DEUTSCHE BANK: These 2 risks could derail the US economy

Akin Oyedele   Feb. 17, 2017,

With the US economic recovery entering its eighth year, there continue to be questions about how much longer it can go on.

Torsten Sløk, Deutsche Bank’s chief international economist who has been staunchly bullish on the economy for a while, wrote on two things that could derail the expansion in a client note on Friday.

They both relate to consumer credit, which happened to be one of the biggest drags on the economy during the last recession.

At the moment we worry about two downside risks to the US outlook,” Sløk said.  “We have had a very long recovery, and credit quality is deteriorating,” Sløk said.

“The general problem is that as an expansion ages more money is allocated to less credit-worthy uses and as a result risks rise that borrowers will not be able to pay back the money they owe.”


report from the New York Fed showed that household debt rose in 2016 and was $99 billion short of the peak in 2008. According to The Wall Street Journal, the increase last year was the most in a decade.

Late payments on credit card debt continue to increase, as the chart shows.

But credit card delinquencies cover just one kind of consumer debt. The New York Fed’s report also showed that in the fourth quarter, total delinquencies were roughly stable. Balances that were 30 days late made up 1.1% of all balances in the fourth quarter, a hair above the cycle low of 1% recorded in Q1.

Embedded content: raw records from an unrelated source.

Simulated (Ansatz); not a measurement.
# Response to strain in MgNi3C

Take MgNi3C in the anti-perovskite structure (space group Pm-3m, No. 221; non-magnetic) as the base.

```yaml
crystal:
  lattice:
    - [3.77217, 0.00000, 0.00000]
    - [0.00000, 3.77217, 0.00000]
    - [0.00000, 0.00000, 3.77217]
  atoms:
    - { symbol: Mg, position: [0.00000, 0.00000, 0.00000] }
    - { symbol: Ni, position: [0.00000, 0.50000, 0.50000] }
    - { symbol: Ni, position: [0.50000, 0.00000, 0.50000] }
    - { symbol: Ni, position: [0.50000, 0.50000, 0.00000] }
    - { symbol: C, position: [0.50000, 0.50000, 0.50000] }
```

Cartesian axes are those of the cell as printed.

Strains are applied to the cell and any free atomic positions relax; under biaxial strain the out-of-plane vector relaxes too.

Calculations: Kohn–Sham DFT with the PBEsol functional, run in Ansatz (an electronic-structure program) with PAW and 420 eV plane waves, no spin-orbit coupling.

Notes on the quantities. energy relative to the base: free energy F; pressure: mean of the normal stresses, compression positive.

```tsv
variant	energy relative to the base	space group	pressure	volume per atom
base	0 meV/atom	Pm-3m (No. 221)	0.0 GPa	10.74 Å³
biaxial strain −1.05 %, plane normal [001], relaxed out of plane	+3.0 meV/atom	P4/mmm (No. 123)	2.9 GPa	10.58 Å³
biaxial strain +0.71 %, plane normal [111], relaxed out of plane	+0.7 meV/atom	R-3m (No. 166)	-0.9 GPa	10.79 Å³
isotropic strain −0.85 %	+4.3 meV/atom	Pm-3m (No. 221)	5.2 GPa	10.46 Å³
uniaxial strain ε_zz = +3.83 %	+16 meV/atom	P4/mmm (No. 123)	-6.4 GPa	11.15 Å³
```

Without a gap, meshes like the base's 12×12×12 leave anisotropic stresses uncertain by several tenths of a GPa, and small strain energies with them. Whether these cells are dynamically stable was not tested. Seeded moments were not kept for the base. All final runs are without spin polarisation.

Sløk’s second worry amid his bullish view is on how the economy responds to higher interest rates, which the Federal Reserve theoretically uses to cool demand for credit in a heating economy.

But with interest rates still near 0% and economic growth only satisfactory, the recent slowdown in lending growth may have been too severe.

Banks reported weaker demand for mortgage loans in the fourth quarter according to the Fed’s Senior Loan Officer Survey, likely because of the rise in interest rates after the election.


This happened even with the fed funds rate at 0.66%, a historically low level that the Federal Reserve is on track to continue nudging higher if the economy doesn’t slow down.

“The bottom line is that we have an aging expansion with easy money for a long period and this has resulted in more and more lending to lower-quality consumers and corporates, and as interest rates begin to rise these lower-quality borrowers may not be able to service their loans,” Sløk said.

The important question, he added is whether the number of low-quality borrowers is large enough to slow down the economy.

“The prospects of President Trump implementing pro-growth policies will likely delay when we enter the next recession but it remains clear that the downside risks of keeping interest rates ‘lower for longer’ are not going away,” Sløk said.